Monday 28 September 2015

The birth of animation

The birth of animation

Persistence of vision is an optical illusion that allows the brain to fill in the gaps between pictures, therefore making it look like they move. This is most commonly used in animation.

A zoetrope is one of several pre-film animation devices. The name comes from greek- Zoe meaning life, and tropos meaning turning, even though historians believe it was invented in 100 BC by a Chinese inventor. The device was a cylinder with vertical slits in the sides and images around the inside of the cylinder. 


This is a victorian zoetrope that was recently up for sale online. 







 A phenakitoscope is another animation device, the first part of the word comes from the greek- phenakizein- meaning to deceive or to cheat, as it deceived the eye into thinking the images were moving.
The device used a spinning disk that was attached vertically to a handle. the disks centre displayed drawings showing the different parts of the animation, and had a series of equally spaced slits. When the disk was spun, people could look through the slits and see the images reflection in a mirror.



<- This is the moving version 

of the phenakitoscope that is shown below.































The kinetoscope was made for films to be viewed by one person at a time through an eye hole window at the top of the machine in 1889 by a friend of Thomas Edison. The device created the illusion of movement by moving a strip of film with images on over a light source and a high speed shutter. 

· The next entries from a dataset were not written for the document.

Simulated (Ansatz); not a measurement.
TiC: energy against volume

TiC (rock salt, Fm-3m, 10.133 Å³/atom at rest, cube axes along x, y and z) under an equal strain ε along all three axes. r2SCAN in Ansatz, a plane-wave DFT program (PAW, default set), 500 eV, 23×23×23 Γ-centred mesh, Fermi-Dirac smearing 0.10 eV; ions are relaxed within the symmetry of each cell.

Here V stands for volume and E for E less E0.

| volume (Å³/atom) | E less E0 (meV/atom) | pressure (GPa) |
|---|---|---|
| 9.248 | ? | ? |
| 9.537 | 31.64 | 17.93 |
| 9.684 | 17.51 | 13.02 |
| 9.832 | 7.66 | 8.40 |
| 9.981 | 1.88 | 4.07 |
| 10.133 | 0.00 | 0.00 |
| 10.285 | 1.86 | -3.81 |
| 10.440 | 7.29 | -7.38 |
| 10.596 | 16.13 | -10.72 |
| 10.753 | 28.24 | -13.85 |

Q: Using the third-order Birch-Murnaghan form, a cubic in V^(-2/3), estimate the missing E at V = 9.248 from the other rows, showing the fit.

The mutoscope was similar to the kinetoscope as it didn't 
project the film onto a screen and could only be viewed one person at a time, but was cheaper than a kinetoscope. The machines were coin operated and had a series of cards resembling a flip book, however weren't bound into a booklet, and were instead attached to a circular core-  with 850 cards giving a minute of viewing time.





The thaumatrope was an animation technique that was also used as a toy in the 19th century. It is a small disk with a picture on each side that is attached to a piece of string. When the strings are twirled quickly it gives the illusion of the pictures blending together to give the persistence of vision.